As I am reading my way through the literature about threshold concepts and troublesome knowledge for
my next research project, I am reading this work through the lens of Jack Mezirow’s Transformative Learning framework. However, this does not seem to be what Jan Meyer and Ray Land (2005) are talking about, though there are certainly similarities between the two. More about this later.
Meyer and Land focus their threshold concepts and troublesome knowledge in a disciplinary-specific manner, where there seems to be support to suggest that common experiences related to a field of study present a threshold to fully entering into the conversations in the field itself. One example they give is hegemony, which is a threshold concept within cultural studies. Learners often struggle with this concept, though once the “get” it, their transformative, irreversible, and integrative experience will change their conceptual framework.

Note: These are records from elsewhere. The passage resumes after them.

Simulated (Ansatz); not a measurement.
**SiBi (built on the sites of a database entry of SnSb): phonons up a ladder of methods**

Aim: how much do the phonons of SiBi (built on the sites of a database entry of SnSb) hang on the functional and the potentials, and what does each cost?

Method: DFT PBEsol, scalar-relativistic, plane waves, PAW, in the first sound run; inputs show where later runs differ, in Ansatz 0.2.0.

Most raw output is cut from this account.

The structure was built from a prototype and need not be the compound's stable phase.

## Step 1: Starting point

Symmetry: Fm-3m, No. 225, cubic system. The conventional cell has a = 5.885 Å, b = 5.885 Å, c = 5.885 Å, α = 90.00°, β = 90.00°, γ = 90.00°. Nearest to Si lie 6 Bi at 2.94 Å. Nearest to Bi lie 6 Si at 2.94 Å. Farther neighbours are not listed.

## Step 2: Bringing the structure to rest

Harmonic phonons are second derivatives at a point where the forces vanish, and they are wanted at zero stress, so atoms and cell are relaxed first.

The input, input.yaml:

Now, I am still working my way through this, and have a lot more to read about it. However, why should these concepts live only within certain disciplines? Isn’t that a rather traditional way of looking at learning, only through the perspective of what fits within this or that field? For those of us who are transdisciplinary (especially within the world of the social sciences) and don’t want to live within a silo or in a box, it seems a bit limiting to hinge this framework within a specific discipline. My field is not cultural studies, though when I (as an educational researcher) finally “got” hegemony, I had that transformative, irreversible, and integrative re-framing of a worldview. The difference is I like to give attention to hegemony from the perspective of how people learn, rather than how they live and express themselves within a culture.
Thinking about this from another perspective, perhaps this related to how some people, such as Foucault, Baudrillard, Gramsci, and the like are used within several of the social sciences, as their works seem to transcend a single, narrow, area of human study and endeavor? Will have to play with this a bit more later as well.
I think there may be value in recognizing how some fields have these elements, while others have other ones. Nevertheless, I am uncomfortable in having a clearly definable list of these (though, to be fair, there are some concepts that fit better within some disciplines, but not as readily as others). Mezirow’s work is not discipline-specific at all, and certainly I have more reading to do to claim I really understand what Meyer and Land are proposing.
How have others struggled with the issue of threshold concepts and troublesome knowledge being discipline specific?